Chipotle is a stock that I’ve viewed as overvalued for a long time. (I taught a financial statement analysis class in 2009 or 2010 where the final project was a Chipotle valuation. Some day I’ll dig my estimates up and figure out how badly my estimates missed the subsequent performance.)
It’s in the news recently because the stock (currently trading around $3,200 a share) is scheduled to split 50-for-1. It’s currently trading at around a P/E ratio of 60 for a market cap of almost $90 billion. This continues to strike me as nonsense, and I looked up the most recent CFRA report. Here’s what they say about valuation following the most recent quarter:
CFRA Maintains Buy View on Shares
of Chipotle Mexican Grill, Inc. (CMG 3125.29****):
We lift our 12-month target to $3,700 from
$2,930, 66.0x our 2024 EPS, a premium to CMG’s
five-year average forward P/E, reflecting CMG’s
outsized growth relative to peers. We raise our
2024 EPS to $56.04 from $54.12 and 2025’s to
$66.35 from $65.10.
Sure, let’s raise the target price by 26%(!) based on revising earnings expectations upwards by about 2-3%. What on earth is going on?
Anyone interested in this stuff should read “When Genius Failed” about Long-Term Capital Management failing in the 1990s.
The biggest lessons I took from it as a professional trader are:
No matter how smart someone’s models and programs are, the markets are still influenced by human traders with human emotions
(What the above post reminded me of) The biggest factor in derivatives markets is the capital constraints on individuals. The cycle of being forced to liquidate is ruthless and will continue until someone with more capital steps into the market.
I also took away that just because your back tested model says you’re hedged, that does not mean you are hedged. Also leverage is often fatal in a crisis.
For sure. Even when I’m trading in a single Treasuries Options market with only 5 expiration dates in play, it can be really hard to tell what is and isn’t correlated risk.
It’s also really hard to treat things as risky when multiple years go by with no whiff of that being an actual risk, which is how people get undisciplined and ultimately fail.
Absolutely. In my world everyone got used to rates being 0 for a decade. Not fun to buy interest rate caps for 10+ years and be out of the money the whole time. So they stopped and now they’re fucked.
Even though I have access to much better data if I have the energy to do some light coding, I think https://www.portfoliovisualizer.com/ is great for this kind of thing.
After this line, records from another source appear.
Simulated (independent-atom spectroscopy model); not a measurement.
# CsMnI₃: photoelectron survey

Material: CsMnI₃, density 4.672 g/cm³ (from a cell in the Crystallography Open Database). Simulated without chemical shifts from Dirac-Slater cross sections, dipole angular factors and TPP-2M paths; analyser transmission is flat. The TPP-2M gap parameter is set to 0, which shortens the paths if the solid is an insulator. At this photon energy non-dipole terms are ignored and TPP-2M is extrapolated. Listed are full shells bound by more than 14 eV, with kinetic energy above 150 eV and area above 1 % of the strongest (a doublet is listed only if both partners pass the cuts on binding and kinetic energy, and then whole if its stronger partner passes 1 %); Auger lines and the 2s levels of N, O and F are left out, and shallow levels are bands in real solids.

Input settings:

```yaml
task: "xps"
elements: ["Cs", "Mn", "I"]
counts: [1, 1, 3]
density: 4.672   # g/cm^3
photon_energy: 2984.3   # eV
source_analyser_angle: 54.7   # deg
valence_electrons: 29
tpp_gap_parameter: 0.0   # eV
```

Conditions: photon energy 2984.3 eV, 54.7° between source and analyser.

This is the sincere belief of half the Crypto thread in this forum. In Portnoy’s case, i think he’s doing a bit to maximize expected value of future grifts.
Maybe someone can help me understand this … I often see people who have invested in a stock lamenting short sellers working to depress the share price. But how would this work? Someone borrows the shares and then tries to sell low rather than high? But in general it seems like the larger market creates the price, all the sales have to have a buyer … So mostly it seems like WSB retail nonsense, when people say this.
There are firms that specialize in short positions that do a lot of research and then release their results if they find the company’s financials are full of shit. That can be effective in driving down the price. But that’s probably not what these people are talking about.